The Foo and Bar addition
I did not add Foo
and Bar
to make the model look better, but to make it more expressive. I deem they are important due to the following:
As A
and B
share the attribute named E
, this feature suggests that they are subentity types of a distinct (but related) sort of concept, event, person, measurement, etc., which I represented by means of the Bar
superentity type that, in turn, is a subentity type of Foo
, which holds the D
attribute at the top of the hierarchy.
Since C
only shares one attribute with the rest of the entity types under discussion, i.e., D
, this aspect insinuates that it is a subentity type of another kind of concept, event, person, measurement, etc., so I depicted this circumstance by virtue of the Foo
super entity type.
However, these are just assumptions, and since a relational database is meant to reflect the semantics of a certain business context accurately, you have to identify and classify all the things of interest in your specific domain so that you can, precisely, capture more meaning.

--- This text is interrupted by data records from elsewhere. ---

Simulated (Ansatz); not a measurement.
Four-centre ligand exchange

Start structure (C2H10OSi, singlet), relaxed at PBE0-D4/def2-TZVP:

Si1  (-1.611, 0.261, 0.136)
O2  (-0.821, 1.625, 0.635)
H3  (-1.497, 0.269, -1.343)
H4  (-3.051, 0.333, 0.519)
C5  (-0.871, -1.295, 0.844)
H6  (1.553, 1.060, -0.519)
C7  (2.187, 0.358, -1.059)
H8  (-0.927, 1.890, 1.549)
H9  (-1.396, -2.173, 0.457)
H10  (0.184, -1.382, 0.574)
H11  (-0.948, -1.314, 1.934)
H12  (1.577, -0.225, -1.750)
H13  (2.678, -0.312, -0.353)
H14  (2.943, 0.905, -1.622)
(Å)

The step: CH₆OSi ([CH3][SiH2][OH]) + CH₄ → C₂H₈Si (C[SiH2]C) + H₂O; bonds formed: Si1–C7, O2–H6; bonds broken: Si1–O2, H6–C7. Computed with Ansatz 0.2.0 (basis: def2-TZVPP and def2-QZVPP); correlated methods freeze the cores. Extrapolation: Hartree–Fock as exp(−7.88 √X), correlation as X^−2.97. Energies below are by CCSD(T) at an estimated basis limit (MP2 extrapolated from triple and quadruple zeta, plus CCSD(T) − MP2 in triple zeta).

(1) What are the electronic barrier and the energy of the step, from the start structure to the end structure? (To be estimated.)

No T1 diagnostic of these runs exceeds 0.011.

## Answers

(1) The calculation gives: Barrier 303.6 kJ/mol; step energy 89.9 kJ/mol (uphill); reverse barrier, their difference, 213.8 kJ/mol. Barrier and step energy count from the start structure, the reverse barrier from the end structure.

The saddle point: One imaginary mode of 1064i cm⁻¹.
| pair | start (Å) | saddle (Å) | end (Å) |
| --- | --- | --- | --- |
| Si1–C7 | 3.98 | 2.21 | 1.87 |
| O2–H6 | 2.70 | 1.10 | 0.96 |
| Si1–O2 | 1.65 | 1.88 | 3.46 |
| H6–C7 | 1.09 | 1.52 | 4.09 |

Important factors at the design phase
It is quite useful to be aware of the fact that, putting all the terminology aside, an exclusive supertype-subtype cluster is an ordinary relationship. Let us describe the situation in the following way:
- Each exclusive superentity type occurrence is related to only one subentity type complement.
Thus, there is a correspondance (or cardinality) of one-to-one (1:1) in these cases.
As you know from your preceding posts, the discriminator attribute (column, when implemented) plays a paramount role when creating an association of this nature, because it indicates the correct subtype instance with which the supertype is connected. The migration of the PRIMARY KEY from (i) the supertype to (ii) the subtypes is also of prime significance.
Concrete DDL structure
And then I wrote a DDL structure that is based on the logical model presented above:
CREATE TABLE FooType -- Look-up table.
(
FooTypeCode CHAR(2) NOT NULL,
Description CHAR(90) NOT NULL,
CreatedDateTime DATETIME NOT NULL,
CONSTRAINT PK_FooType PRIMARY KEY (FooTypeCode),
CONSTRAINT AK_FooType_Description UNIQUE (Description)
);
CREATE TABLE Foo -- Supertype
(
FooId INT NOT NULL, -- This PK migrates (1) to ‘Bar’ as ‘BarId’, (2) to ‘A’ as ‘AId’, (3) to ‘B’ as ‘BId’, and (4) to ‘C’ as ‘CId’.
FooTypeCode CHAR(2) NOT NULL, -- Discriminator column.
D INT NOT NULL, -- Column that applies to ‘Bar’ (and therefore to ‘A’ and ‘B’) and ‘C’.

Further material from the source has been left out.